In spite of Cajetan’s enduring significance, Hrynkiw observes that, “no study of him as a theologian in his own right was ever made.”[6] Cajetan on Sacred Doctrine is a first step toward such a study. The text is divided into two parts. First, Hrynkiw presents a broad account of Cajetan’s theological outlook (Part I). Second, he gives a fine-grained presentation and interpretation of Cajetan’s commentary St. Thomas Aquinas’s Summa theologiae Ia, q. 1 (Part II).
The first question of St. Thomas’s Summa theologiae Ia considers the topic of sacred doctrine in eight articles. He argues that humans need some special instruction (sacred doctrine is, literally, holy teaching) beyond that which is graspable by human reason. Moreover, Thomas argues that this body of knowledge is science in the Aristotelian sense: an axiomatic deductive system. However, sacred doctrine is a particular kind of axiomatic deductive system. Like music, sacred doctrine is a body of knowledge that relies upon another body of knowledge for its most fundamental axioms. Thomas’s way of making this point is calling sacred doctrine a “subaltern” science – a body of knowledge subordinate (sub) to another (alter). For example, with music that alter body of knowledge is arithmetic. For sacred doctrine, it is the knowledge possessed by God and the blessed, those saints who have come to know God face to face, even as they are known.
Thomas’s basic outlook has much to commend it. It explains why theology proceeds by deduction, or argument, without reducing the entirety of the Christian intellectual endeavor to the parsing out of consequences. His distinction between the articles and preambles of faith have a venerable history. The implications of Thomas’s account of sacred doctrine for the doctrine of revelation, and therefore our conception of Scripture, are extensive and illuminating. Indeed, the Summa theologiae and its enduring legacy is a testament to the value of Thomas’s approach to the theological task.

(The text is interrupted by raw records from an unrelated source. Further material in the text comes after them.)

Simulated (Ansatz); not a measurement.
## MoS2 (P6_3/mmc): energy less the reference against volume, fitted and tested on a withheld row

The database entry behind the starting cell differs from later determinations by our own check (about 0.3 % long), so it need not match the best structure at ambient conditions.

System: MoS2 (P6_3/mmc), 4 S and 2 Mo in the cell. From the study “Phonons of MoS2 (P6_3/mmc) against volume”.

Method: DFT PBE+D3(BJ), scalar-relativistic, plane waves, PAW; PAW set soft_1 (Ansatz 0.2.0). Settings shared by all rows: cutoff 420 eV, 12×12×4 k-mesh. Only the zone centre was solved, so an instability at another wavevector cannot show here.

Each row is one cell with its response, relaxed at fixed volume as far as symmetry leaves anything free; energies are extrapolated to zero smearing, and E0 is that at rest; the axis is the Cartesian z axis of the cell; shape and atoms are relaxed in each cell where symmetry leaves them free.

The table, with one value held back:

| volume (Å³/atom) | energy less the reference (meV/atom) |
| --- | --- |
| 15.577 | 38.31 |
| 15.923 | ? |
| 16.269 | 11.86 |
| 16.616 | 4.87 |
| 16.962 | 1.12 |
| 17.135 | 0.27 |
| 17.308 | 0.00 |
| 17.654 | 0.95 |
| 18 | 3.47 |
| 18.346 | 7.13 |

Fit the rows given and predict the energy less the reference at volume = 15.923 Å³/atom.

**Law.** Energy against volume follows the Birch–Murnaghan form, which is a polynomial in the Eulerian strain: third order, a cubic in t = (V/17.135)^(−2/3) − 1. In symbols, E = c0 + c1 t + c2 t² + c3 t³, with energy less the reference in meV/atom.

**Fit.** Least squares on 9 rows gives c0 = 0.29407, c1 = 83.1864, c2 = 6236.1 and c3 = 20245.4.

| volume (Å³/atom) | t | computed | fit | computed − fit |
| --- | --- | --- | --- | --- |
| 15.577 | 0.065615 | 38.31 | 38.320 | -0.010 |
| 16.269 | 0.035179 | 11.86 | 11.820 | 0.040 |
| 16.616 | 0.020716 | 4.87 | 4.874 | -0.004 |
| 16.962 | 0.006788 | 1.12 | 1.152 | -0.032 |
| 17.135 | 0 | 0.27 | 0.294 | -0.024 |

It is no surprise, then, that many subsequent theologians articulated their theology by way of commentary on St. Thomas’s text. This was not inevitable. In the immediate aftermath of Thomas’s passing, leading scholastic theologians continued the broader project of commenting the Sentences of Peter Lombard. Other, more technically sophisticated lights emerged in the thirteenth and fourteenth centuries.
During the first decades of the fifteenth century, John Capreolus revived interest in St. Thomas with his commentary of the Summa theologiae. Thus Capreolus, “Prince of the Thomists,” established the venerable tradition of commenting on the Summa theologiaea. Among that tradition’s many fruits are Cardinal Cajetan’s own commentary.
This broader context is important for understanding the approach to theology Hrynkiw and Cajetan commend. It is theology done ad mentem divi Thomae, according to the mind of St. Thomas. Cajetan, like Capreolus before him, seeks to understand the wisdom contained in sacred doctrine by studious contemplation of the wisdom of St. Thomas, mediated through the Summa theologiae.
Two features of Cajetan’s commentary are notable in this respect, both of which Hrynkiw helpfully illumines. First, Cajetan exemplifies the capacity of scholastic commentators to inhabit and advance the wisdom of magisterial thinkers. Second, he captures the dialogical spirit of scholastic Thomism.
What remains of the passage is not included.